In the not too distant future, as Chamberlain indicated in the quote above, the integrations of these technologies, smart contracts and artificial intelligence, could lead to autonomous legal and judicial entities that operate without the necessity for human intervention which could provide society with a fair and unbiased application of the law. For a utopian conception of artificial intelligence, these autonomous contracts or judicial entities are structures that are capable of governing certain aspects of our society absent the prospect of cheating. But this concept – that of the machine governor or dictator – is one that Elon Musk extrapolated into an immortal machine dictator. It’s never been clear to me why a digital intelligence would be interested in fighting for territory with humans instead of expending far less energy to leave the planet and exist in the freedom of the expanse of space. A digital intelligence would not require oxygen, and mineral wealth, abundant in space, would enable it to travel and prosper far out of human reach. The Skynet/terminator scenario was probably not what Musk meant when he mentioned the immortal despot. The danger would come from a regime that resembles the Stalinist dictatorships of the communist era codifying their pernicious ideology and legal framework into a set of A.I. judicial and legislative frameworks. And unlike what occurred with the disintegration of the Yugoslav state after the death of the dictator Tito, the framework would persist long after the original proponents of the ideology passed from the earth. A truly frightening scenario arises from a state governed by a rudimentary A.I. that causes a famine like the Holodomor in the Soviet Union. These constructs would not pivot or change, and assuming that their rules lead to the death of those in charge, they would wind up presiding over a graveyard, tirelessly watching and enforcing their rules on a population in absentia.

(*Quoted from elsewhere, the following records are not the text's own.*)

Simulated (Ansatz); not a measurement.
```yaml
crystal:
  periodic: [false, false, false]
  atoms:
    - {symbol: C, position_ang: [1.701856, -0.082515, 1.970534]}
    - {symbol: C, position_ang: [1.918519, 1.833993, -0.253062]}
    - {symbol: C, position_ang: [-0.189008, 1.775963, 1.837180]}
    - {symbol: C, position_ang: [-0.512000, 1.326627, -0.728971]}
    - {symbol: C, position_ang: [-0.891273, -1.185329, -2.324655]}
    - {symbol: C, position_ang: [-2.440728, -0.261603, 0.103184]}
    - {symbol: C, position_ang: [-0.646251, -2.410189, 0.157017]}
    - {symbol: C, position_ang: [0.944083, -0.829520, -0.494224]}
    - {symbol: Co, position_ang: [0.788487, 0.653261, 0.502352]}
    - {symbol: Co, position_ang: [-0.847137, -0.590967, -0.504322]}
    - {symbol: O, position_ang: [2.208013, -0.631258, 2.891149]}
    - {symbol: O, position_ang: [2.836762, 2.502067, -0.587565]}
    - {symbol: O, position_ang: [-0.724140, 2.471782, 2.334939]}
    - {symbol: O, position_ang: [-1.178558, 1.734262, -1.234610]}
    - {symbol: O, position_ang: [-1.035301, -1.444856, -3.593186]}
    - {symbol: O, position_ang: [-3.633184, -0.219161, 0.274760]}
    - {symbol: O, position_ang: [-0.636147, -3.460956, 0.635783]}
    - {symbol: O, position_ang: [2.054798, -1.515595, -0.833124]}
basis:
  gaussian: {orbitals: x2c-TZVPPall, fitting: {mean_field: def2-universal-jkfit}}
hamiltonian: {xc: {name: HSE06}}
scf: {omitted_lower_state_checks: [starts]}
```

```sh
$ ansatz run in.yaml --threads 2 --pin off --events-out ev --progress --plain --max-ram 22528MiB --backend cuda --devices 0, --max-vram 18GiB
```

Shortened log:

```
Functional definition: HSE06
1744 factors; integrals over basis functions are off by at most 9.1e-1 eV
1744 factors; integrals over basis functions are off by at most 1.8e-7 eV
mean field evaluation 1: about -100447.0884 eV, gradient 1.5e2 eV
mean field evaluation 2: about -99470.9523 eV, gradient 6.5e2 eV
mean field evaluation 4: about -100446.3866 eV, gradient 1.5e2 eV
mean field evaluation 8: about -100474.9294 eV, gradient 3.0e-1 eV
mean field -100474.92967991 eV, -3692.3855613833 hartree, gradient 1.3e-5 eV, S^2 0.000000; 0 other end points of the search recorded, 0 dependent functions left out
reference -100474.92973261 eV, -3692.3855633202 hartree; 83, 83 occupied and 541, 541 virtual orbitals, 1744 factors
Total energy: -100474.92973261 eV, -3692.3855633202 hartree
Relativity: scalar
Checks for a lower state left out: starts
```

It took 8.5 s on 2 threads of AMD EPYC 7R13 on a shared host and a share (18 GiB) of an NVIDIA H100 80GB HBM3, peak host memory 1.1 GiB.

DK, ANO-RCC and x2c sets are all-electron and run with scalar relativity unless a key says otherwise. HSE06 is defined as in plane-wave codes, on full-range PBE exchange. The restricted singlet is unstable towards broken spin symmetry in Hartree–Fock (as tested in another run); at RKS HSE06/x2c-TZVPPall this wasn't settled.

As our artificial intelligence technologies improve, it may become tempting to replace corruptible human elements with more steady and even-handed machine intelligence – that’s not to say that an A.I. cannot be corrupted by design, but I suspect that the frameworks that come out of democratic societies will be a softer kind than the whip-cracking A.I. despot. As a thought experiment, the possibility exists that an A.I. would govern human society to a greater benefit than humans are capable of doing themselves. In this sense, instead of presiding over the extermination or the subjugation of humanity, it could temper some of the pitfalls found in our often chaotic and unpredictable political, economic, and social systems – a benevolent machine dictatorship. If a society ran like clockwork, if economic and social opportunities were provided equally to all absent barriers of social, racial, or political discrimination and humans were enabled to lead productive and fulfilling lives under an artificial intelligence’s constantly improving mandate, it would drastically improve the lives of billions.
Perhaps there’s a middle ground between an altruistic machine emperor and an immortal despot. As Chamberlain argues, these constructs could be used to streamline the judicial and legislative process, and over time they will be refined and improved to provide a more reasonable and accurate framework than exists within our current governmental structures. We are already seeing the emergence of smart contracts that represent viable alternatives to traditional centralized platforms, and smart contracts are increasingly finding use-cases in decentralized finance. If Chamberlain is correct, these smart contracts may soon be finding applications within our legislative and judicial frameworks, powering everything from tax collection to dispute resolution to elections. The boon to these integrated systems would be speed, accuracy, transparency, and the inability to cheat. But whether these tools wind up being dictatorial cudgels or democratic godsends would seem to depend on the regimes that implement them. Like any technology, they are not inherently evil; the evil is found in the way that they are used. There is a great potential for positivity with these kinds of administrative technologies, despite some of the more alarming downsides. Ripple is positioning itself at the forefront of these emerging technological fields by providing funding through the UBRI and with its planned expansion into decentralized finance.